• Joe Williams, left, says he has a right to speka out, as Councillor Paul Funnell reiterates his calls for the Indigenous leader to hand back his award. (Facebook)Source: Facebook
Former sports star Joe Williams was asked to hand back his Wagga Wagga Citizen Of The Year award after he refused to stand for the national anthem during the January 25 ceremony.
Laura Murphy-Oates

28 Jan 2016 - 4:12 PM  UPDATED 29 Jan 2016 - 8:42 AM

On January 25 former NRL star and Wiradjuri man Joe Williams proudly accepted the Wagga Wagga Citizen of the Year award for his community work in mental health.

However, his decision not to stand during the national anthem has drawn the ire of local councillor Paul Funnell, who told a local newspaper that "he believes the Indigenous community leader should hand back his award."

'Stan said it - every time an Aboriginal person makes a statement they get mugged back into the shadows.'

It’s a stance he has backed up on Thursday in comments to NITV.

“I am genuine in that, if you disrespect the very nation and organisation that gives you that award you shouldn’t accept it, you should hand it back,” says Cr Funnell.

While the Wagga Wagga mayor has publicly backed Williams' decision, Cr Funnell says that other members of the City Council and the community have reached out to him in support.

“I know of four councillors that have contacted me and agree with me,” he says.

“I was very disappointed in our mayor and I sent him an email saying so, for falling behind Joe,” he says.

“He doesn’t speak for me as a councillor or anything else.”

Joe Williams says he has a right to make his views known.

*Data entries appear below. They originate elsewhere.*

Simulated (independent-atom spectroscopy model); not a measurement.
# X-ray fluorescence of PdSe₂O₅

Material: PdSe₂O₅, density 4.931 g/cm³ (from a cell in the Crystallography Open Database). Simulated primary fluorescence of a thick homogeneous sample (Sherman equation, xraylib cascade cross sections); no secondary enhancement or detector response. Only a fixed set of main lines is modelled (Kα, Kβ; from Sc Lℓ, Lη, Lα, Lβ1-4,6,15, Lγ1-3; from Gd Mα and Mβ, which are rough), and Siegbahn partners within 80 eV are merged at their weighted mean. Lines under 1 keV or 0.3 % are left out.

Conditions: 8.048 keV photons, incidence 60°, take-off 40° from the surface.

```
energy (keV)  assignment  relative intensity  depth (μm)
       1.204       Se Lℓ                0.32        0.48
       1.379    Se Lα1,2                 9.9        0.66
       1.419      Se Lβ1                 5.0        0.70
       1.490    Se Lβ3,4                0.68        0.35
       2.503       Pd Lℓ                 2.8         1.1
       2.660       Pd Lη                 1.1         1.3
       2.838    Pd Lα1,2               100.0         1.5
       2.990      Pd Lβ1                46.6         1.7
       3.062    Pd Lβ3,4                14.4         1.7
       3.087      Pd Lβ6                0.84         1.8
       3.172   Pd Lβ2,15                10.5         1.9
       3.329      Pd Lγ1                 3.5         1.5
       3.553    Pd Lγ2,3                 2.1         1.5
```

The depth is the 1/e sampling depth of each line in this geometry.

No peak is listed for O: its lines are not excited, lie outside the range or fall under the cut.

“I’m someone who is extremely proud of who I am, and extremely honoured for this award because it recognises the community work that I do,” says the local Indigenous leader.

“But my stance and that statement was about the honour and recognition of the ancestors and the struggles of injustice with Aboriginal and Torres Strait Islander people for about 200 years.”

“People say that it was divisive and that I’m dividing the community, I’m not dividing the community. Aboriginal people all over our community mourn on that day, so by people going out and celebrating it they’re actually being divisive.”


He says he will not be handing back the award and he wishes that the councillor had tried to speak with him.

“No I won’t hand it back because that takes away from the significant work that I’ve been doing in the community,” he says.

“To Paul Funnell- come and ask me why I didn’t stand. Then we can open a conversation about the injustice of Aboriginal and Torres Strait Islander people.”

The Wiradjuri man has read some vitriolic comments online about his decision.

“There’s been a huge amount of backlash on the actual sites that print the article and so forth ... there was a comment from a lady who reached out to me two years ago to save her son from suicide. And the comment was that I’m a disrespectful guy.”

He says he has taken strength from other Indigenous leaders speaking out in the media, such as NITV journalist Stan Grant.

“Stan said it - every time an Aboriginal person makes a statement they get mugged back into the shadows,” he says.

“I don’t stand up for me, it’s for my children and their children and their children. I know that I’ll die with racism still in this country, but it’s for my children- I don’t want to see them face it.”

General Manager Alan Eldridge, and Mayor of the City of Wagga Wagga Councillor Rod Kendall, issued a joint statement this afternoon.

“The comments made by Councillor Paul Funnell are his own and do not reflect the views of the City of Wagga Wagga or its staff."

“The Australia Day Awards are determined by the Wagga Wagga Australia Day Committee, which is currently made up of community representatives, former award recipients and Council representatives.”